Sunday, February 3, 2008

Life Changes

One of the most vivid memories I have of my grandmother is the final salvo in her war against squirrels. An avid birdwatcher, she had for years sought the perfect way to feed birds without fattening the local squirrels. When standalone birdfeeders didn’t work she’d suspended them from fishing line strung some thirty feet between neighboring trees. She would periodically trap squirrels and release them miles away. “They’re like dogs,” she’d explained to me when they’d invariably resume the onslaught, “they know where home is.” Convinced she recognized several that had found their way back to the promised land, she had my grandfather drown one unlucky rodent in some kind of bizarre statement. Nothing worked.

One summer day I was playing in her backyard and heard a thump, turned and saw a squirrel in its death throes on the ground next to me. I had read about when it rained frogs in Pharaoh’s Egypt and ran for cover to the nearby porch. My grandmother was there holding what looked like an assault rifle with a small plume of smoke escaping the barrel. It was the last time she’d ever kill one; my grandfather – racked with guilt for his complicity in the squirrel drowning – intentionally misaligned the scope to save the squirrels of Billerica, Massachusetts.
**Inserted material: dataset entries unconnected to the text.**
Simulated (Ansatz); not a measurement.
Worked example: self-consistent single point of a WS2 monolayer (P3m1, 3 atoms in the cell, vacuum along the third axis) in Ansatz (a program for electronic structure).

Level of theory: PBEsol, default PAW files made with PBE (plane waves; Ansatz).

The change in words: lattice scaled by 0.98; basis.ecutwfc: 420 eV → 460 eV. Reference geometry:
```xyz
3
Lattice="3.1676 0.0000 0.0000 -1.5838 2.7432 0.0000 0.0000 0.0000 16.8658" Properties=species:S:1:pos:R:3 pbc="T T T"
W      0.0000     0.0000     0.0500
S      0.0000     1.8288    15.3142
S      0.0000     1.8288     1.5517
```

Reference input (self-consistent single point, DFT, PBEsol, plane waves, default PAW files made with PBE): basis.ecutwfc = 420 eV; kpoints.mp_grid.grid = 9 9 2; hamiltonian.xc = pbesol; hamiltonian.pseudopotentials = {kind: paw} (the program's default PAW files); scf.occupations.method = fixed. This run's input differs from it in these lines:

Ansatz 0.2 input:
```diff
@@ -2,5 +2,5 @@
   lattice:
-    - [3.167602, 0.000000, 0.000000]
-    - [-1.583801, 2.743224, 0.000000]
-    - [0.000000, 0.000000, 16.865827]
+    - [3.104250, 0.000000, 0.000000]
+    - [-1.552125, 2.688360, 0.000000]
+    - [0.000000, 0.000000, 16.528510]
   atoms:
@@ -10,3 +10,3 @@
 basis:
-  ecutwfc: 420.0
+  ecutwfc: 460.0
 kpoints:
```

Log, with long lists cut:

Fast forward twenty-five years and I am sitting at her bedside in a hospice in south Atlanta. She is 87, has lungs riddled with pneumonia, and is 5 years into Alzheimer’s. She will die soon.

I am surprised to find her hair soft to the touch. They bathe her daily. While her skin is old and frail, her still feminine hands belie her condition. Her nails are painted and her fingers still wear the rings she’s worn for decades. It is as though the life is exiting slowly, from her body, from her lungs, from her face, until only her hands can contain it. She clasps them together on occasion and rests them on her stomach. It suggests her essence, dignified independence.

Periodically she wakes, picking at her clothing, coughing, and mumbling incoherently, sometimes managing to swallow a few ice chips before drifting away. There are moments of lucidity, but longer periods of vacant stares and labored breathing. According to the pamphlet on dying on her nightstand, she has one foot in this world and one foot in another. It makes sense.

I don’t have much experience with dying. I was surprised to learn they really don’t feed you much in hospice. The dying body doesn’t need food. They say she prefers the room quiet, so as not to distract her from the process. She is reconciling her life, filling in the blanks, and coming to terms. It is utterly human.

In a nearby room a baby is crying. The disparity between one life ending and another beginning is oddly comforting. It is good to be reminded of the cycle of things.